JANE HOLZER has always been a woman of her age. In her youth, when she was known as Baby Jane Holzer, she was a model, actress and protégée of Andy Warhol. Today, she is an art collector and real estate developer with a penchant for buying and renovating luxury town houses.

Now she has passed through another New York rite of passage, suffering through a downtown landlord-tenant battle. In this case, Ms. Holzer was the landlord.

Last week, she abandoned a fight to evict a freelance hairstylist from a Lower East Side building she owns. The tenant was living on the ground-floor; Ms. Holzer wanted the space for herself.

The fight dates back to 2006, when Ms. Holzer sought to regain control of two rent-stabilized apartments that had been carved out of a former grocery at 161 Stanton Street, a 25-foot-wide apartment building on the newly fashionable Lower East Side.

After her time as a Warhol superstar, Ms. Holzer, the daughter and former wife of real estate investors, began buying property in New York and Florida. Eventually, her portfolio included a pair of tenement buildings on Stanton Street that, according to deed filings, cost her about $40,000 in 1983.

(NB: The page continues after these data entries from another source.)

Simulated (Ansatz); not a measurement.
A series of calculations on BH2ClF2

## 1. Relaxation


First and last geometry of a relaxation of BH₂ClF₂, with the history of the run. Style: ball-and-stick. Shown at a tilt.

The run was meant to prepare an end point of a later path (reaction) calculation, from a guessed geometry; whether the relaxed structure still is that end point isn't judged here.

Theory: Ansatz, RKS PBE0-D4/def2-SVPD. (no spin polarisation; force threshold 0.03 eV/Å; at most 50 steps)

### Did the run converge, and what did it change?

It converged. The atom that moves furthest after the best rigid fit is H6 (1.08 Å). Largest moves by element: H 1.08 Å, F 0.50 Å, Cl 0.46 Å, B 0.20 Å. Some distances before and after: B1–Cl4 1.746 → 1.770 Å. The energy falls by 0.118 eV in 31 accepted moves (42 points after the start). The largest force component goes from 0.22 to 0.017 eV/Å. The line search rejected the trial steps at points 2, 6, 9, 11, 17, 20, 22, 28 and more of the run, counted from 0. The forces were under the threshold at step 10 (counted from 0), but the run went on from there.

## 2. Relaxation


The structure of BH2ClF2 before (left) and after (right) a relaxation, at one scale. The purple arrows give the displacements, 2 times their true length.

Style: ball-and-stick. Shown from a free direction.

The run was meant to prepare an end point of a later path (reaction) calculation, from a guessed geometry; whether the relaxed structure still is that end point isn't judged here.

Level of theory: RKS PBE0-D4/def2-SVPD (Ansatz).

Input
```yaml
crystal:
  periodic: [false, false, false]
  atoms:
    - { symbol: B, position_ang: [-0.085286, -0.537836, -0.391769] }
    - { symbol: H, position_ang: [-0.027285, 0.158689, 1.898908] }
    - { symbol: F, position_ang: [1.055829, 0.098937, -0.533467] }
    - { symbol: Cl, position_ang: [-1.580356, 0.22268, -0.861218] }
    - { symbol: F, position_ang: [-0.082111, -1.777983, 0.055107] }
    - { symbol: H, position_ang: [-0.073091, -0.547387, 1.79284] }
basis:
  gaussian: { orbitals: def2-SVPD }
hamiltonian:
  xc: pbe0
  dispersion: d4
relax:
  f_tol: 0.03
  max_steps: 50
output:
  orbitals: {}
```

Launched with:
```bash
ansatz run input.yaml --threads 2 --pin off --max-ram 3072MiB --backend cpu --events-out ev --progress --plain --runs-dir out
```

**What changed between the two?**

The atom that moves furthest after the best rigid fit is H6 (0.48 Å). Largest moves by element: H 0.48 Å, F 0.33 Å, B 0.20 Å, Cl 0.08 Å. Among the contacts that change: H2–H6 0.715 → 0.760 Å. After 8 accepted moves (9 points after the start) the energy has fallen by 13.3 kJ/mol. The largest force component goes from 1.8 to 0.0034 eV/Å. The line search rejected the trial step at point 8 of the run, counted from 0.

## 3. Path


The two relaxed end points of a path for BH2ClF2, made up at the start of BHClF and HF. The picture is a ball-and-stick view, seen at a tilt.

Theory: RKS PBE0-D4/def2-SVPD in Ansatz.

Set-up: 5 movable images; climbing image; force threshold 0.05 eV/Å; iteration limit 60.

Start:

Laara Raynier, a hairdresser, moved into a 700-square- foot ground-floor apartment about 19 years ago. Her place is in a rear extension illuminated mostly by skylights. Its saving grace is an adjacent 1,500-square- foot garden. She pays about $1,100 a month in rent.

“When I moved in, nobody would come and visit me,” Ms. Raynier recalled. “It was heroin central. I would get home, walk in the door, and there would be a man with a brown paper bag and a gun, selling dope.”

While many building owners try to evict tenants so they can move their families in, Ms. Holzer said she needed the space for an expanded business office. She now splits her operations between Stanton Street and her sprawling 28-foot-wide town house on the Upper East Side.

The other tenants bought a house in the suburbs and moved out. Ms. Raynier and her lawyer, Adam Leitman Bailey, fought on. The case went to trial before a state hearing officer, grinding through excruciating detail and obscure Perry Mason moments (Did Ms. Holzer ever actually use the downtown office? Did she plan to use the back space herself or lease it to a restaurant?).

But last Wednesday, when Ms. Holzer was scheduled to return to the witness stand, her lawyer, Kara Rakowski, of Belkin Burden Wenig & Goldman, announced that she had decided to withdraw the case.

Mr. Bailey said that the withdrawal came about because of inconsistent testimony by Ms. Holzer and her staff, and promised to press on for compensation to cover his legal fees. Ms. Rakowski offered a simpler explanation. She said that with declining commercial rents, Ms. Holzer realized it was cheaper to rent office space elsewhere than fight to recover Ms. Raynier’s apartment.